How It Works¶
Paperless NGX Dedupe uses a multi-stage pipeline to identify duplicate documents efficiently. This page explains each stage in plain terms.
Overview¶
The pipeline works in three broad phases:
- Sync documents from Paperless-NGX and prepare their text
- Index documents using probabilistic data structures (MinHash + LSH) to find candidate pairs without comparing every document to every other
- Score and group candidates using Jaccard and fuzzy text similarity, then cluster them for review
flowchart LR
A[Sync] --> B[Shingle]
B --> C[MinHash]
C --> D[LSH]
D --> E[Score]
E --> F[Cluster]
style A fill:#e8eaf6,stroke:#3f51b5
style B fill:#e8eaf6,stroke:#3f51b5
style C fill:#e8eaf6,stroke:#3f51b5
style D fill:#e8eaf6,stroke:#3f51b5
style E fill:#e8eaf6,stroke:#3f51b5
style F fill:#e8eaf6,stroke:#3f51b5
Step 1: Document Sync¶
When you trigger a sync, Paperless NGX Dedupe fetches documents from your Paperless-NGX instance via its REST API.
For each document, the sync process:
- Stores metadata (title, correspondent, document type, tags, dates)
- Extracts the full OCR text content
- Normalizes the text: lowercases, strips punctuation, collapses whitespace
- Computes a fingerprint (hash of the normalized text) so future syncs can skip unchanged documents
After the first full sync, incremental syncs only fetch documents that have changed.
Step 2: Shingling¶
Before comparing documents, the normalized text is split into overlapping word groups called shingles (also known as n-grams).

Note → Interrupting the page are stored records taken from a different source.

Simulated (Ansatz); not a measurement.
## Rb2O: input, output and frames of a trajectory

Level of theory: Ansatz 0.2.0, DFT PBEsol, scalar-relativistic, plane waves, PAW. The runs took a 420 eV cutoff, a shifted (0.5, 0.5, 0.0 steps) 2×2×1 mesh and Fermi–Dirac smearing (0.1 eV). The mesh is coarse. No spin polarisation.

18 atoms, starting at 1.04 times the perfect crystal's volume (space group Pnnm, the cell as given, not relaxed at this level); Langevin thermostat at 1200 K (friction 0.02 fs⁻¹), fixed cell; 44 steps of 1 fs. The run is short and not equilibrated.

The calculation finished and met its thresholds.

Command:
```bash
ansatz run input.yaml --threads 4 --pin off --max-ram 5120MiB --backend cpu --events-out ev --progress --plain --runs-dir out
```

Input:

With the default ngramSize of 3, the sentence "the quick brown fox jumps" produces these shingles:
- "the quick brown"
- "quick brown fox"
- "brown fox jumps"
Each document becomes a set of shingles. Two documents that share many shingles have similar content, measured by the Jaccard similarity:
The shingle set is the foundation for all subsequent steps.
Documents with fewer words than minWords (default: 20) are skipped because short documents produce too few shingles for reliable comparison.
Step 3: MinHash Signatures¶
Comparing shingle sets directly is expensive -- each set can contain thousands of entries, and comparing every pair of documents would be O(n^2).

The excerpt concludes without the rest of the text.